Dewy skin, pearlescent nails, an iced oat latte in one hand, an Ottessa Moshfegh novel in the other; she’s your Gen Z girl boss who wears a blazer to the club but is too young to know Dilemma by Nelly and Kelly when it plays. If Bella Hadid told her to jump off a cliff she’d post a TikTok before reaching the ground. As the ringleader of the “clean girl aesthetic”, she won’t leave the house without her Charlotte Tilbury Flawless Filter, a wasp-sting-effect lip gloss, and hair so heavily gelled you could knock on it.
If our ‘clean girl’ is the Blair, our ‘messy girl’ (yes, it’s a real thing) is the Serena. Ruling Tik Tok’s For You Page on the other side of the internet lurks the girl who deliberately chips her nail varnish and boasts that she hasn’t had a haircut in five years. She takes her coffee black and will sleep in her makeup so everyone thinks she’s doing a walk of shame the next day. She wants you to think she’s listening to Jimi Hendrix, when really, it’s Doja Cat soundtracking her commute.

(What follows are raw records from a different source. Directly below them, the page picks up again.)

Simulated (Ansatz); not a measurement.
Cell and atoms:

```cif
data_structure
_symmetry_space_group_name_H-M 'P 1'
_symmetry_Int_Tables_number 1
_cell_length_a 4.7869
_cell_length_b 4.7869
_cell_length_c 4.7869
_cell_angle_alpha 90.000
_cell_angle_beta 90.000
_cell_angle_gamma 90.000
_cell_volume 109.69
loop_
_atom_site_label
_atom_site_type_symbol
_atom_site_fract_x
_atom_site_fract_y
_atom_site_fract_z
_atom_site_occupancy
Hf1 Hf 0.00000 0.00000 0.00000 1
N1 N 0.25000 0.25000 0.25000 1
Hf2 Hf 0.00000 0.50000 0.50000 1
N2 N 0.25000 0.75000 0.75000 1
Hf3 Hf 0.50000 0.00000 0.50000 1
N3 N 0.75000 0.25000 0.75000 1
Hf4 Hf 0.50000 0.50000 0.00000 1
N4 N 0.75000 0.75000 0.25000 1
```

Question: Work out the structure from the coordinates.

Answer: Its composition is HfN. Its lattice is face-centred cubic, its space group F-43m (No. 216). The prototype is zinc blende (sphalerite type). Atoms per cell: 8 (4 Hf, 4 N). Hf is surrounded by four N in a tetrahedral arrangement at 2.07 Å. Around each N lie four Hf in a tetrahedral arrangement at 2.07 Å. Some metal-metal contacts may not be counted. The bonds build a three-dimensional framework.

Two households both alike in dignity, these star-crossed lovers do have one thing in common. The ASOS basket portal to one-another’s worlds: the claw clip. It’s the piece of plastic that will chomp down on your hair and sweep it into the shape of a French pastry. For some reason it most frequently appears in tortoiseshell, yet over the past year we’ve seen an groundswell of up-dos, held firmly in place with the trusty claw clip, in all shapes and sizes.
Popularised recently by the off-duty model style of the Hadids, Hailey Bieber et al, the clip first got its grip on society during the 1990s - greatly helped along by the likes of Jennifer Anniston, Gywneth Paltrow, Julia Roberts, and the main proprietor, 90s style icon Sarah Michelle Gellar.
By the mid-noughties, the clip had lost its allure somewhat. It shifted from It Girl fashion accessory to useful tool (a moment that marks the funeral of most fashion items). Just as scrunchies lost their charm, so too did the claw clip. When our mums started wearing them we respectfully decided to put them aside… until, lo and behold, dressing like your mum became cool. After a 15 year hiatus where they were only spotted on the school run, claw clips have clawed their way back into our lives.
Whilst the ‘clean girl’ wears hers to keep everything slicked back and held firmly in place, the ‘messy girl’ scoops everything up on top of her head, only to let it all fall out as the clip gradually surrenders to gravity. There’s also an in between that exists, the nonchalant Parisian version that allows just enough hair to fall out of place and perfectly frame the face.
However you’re wearing it, I for one am glad to see a trend that’s so easy to achieve - I don’t think my hair could take another bleaching. Maybe they’ll be flung aside again soon, at least for now, we’re gripped.